I actually don't care about topics in common usage. "Topics" is the term that gensim uses to refer to each dimension of differentiation in the vector space of the abstraction which summarizes each individual document.
Essentially, I want to create a high dimensional vector which describes/summarizes/distills the documents into something that can be given a distance. Each eigenvector is really a descriptive point in high dimensional space where that document is located.
I'm trying to figure out, given a set of documents, handed a brand-new document that's never been seen before, how far is that document from the cloud of points which represent the documents I already have?
Ultimately, it's intended to be a lens through which you can look at posts to the steem blockchain and get an estimation of how likely any individual post is to be something that you would be interested in up voting/reading.
Essentially I'm trying to run a classification system in reverse. That makes it an interesting problem.
Ok, I see. It will be useful, too much noise to filter out.
The summarization of documents is probably the difficult part to have a good, small and accurate enough representation on which to filter onto.

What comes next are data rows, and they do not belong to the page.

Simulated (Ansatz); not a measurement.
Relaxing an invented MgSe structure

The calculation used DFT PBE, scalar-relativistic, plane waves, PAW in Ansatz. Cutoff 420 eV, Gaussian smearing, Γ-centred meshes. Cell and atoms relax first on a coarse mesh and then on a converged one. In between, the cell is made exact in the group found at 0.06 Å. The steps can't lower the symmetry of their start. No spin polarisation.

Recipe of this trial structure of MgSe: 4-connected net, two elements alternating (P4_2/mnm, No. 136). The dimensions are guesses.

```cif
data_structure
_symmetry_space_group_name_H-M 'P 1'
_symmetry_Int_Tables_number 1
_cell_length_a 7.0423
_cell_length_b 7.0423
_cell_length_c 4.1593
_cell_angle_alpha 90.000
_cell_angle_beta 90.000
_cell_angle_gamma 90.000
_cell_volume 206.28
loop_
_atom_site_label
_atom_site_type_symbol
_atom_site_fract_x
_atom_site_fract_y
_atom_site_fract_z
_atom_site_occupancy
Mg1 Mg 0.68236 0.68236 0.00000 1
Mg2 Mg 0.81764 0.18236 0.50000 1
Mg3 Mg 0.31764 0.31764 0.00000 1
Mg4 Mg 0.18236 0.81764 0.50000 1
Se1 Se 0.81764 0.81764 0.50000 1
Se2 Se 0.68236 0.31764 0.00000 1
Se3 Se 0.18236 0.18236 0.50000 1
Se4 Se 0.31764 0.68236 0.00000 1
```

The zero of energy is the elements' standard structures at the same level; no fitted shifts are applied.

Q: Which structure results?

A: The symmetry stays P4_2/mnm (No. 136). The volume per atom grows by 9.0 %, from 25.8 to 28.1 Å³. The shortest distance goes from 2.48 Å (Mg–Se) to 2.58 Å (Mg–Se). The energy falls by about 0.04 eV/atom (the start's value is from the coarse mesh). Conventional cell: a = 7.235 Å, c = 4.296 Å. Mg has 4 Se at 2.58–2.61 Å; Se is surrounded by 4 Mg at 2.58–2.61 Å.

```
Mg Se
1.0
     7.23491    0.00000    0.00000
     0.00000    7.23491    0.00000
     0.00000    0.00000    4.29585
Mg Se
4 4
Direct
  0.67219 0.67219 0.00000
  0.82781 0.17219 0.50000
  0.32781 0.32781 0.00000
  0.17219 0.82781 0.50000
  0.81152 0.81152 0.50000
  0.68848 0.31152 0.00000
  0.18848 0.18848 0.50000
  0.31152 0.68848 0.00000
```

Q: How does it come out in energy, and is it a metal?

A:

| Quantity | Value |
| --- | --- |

One of the big problems with Steemit as I see it is the fact that trying to find content that you're interested in is like sipping from a fire hose. One directed straight into your face.
My current plan, at least in this sketch code, is to fetch the text of everything that you've uploaded over the last time period (currently 30 days), tokenize it, create a set of eigenvectors which describe all of those documents, magic goes here in determining an average eigenvector, and then take any post to the blockchain, process it through the same vector space, I then see how close it is to the things that you've liked. If it's over some arbitrary threshold, let you know about it.
I actually have my code set up to allow me to switch between n-gram extractions and word tokens on a whim, so at least I'll be able to test both of those to see if one consistently gives me better stuff than the other.
This is experimental programming. It's like mad science but with slightly fewer explosions.
Hmm, are you sure the average eigen vector thing would work?
Is your plan just to compute the LSA on the set of your own posts (in a 30 day period)? And then determine how close other posts are? I guess the dataset will most likely be too small. Instead of filtering noise, the LSA might even enhance it unless you are a posting machine (could this explain why you end up with quite common words in your topics?).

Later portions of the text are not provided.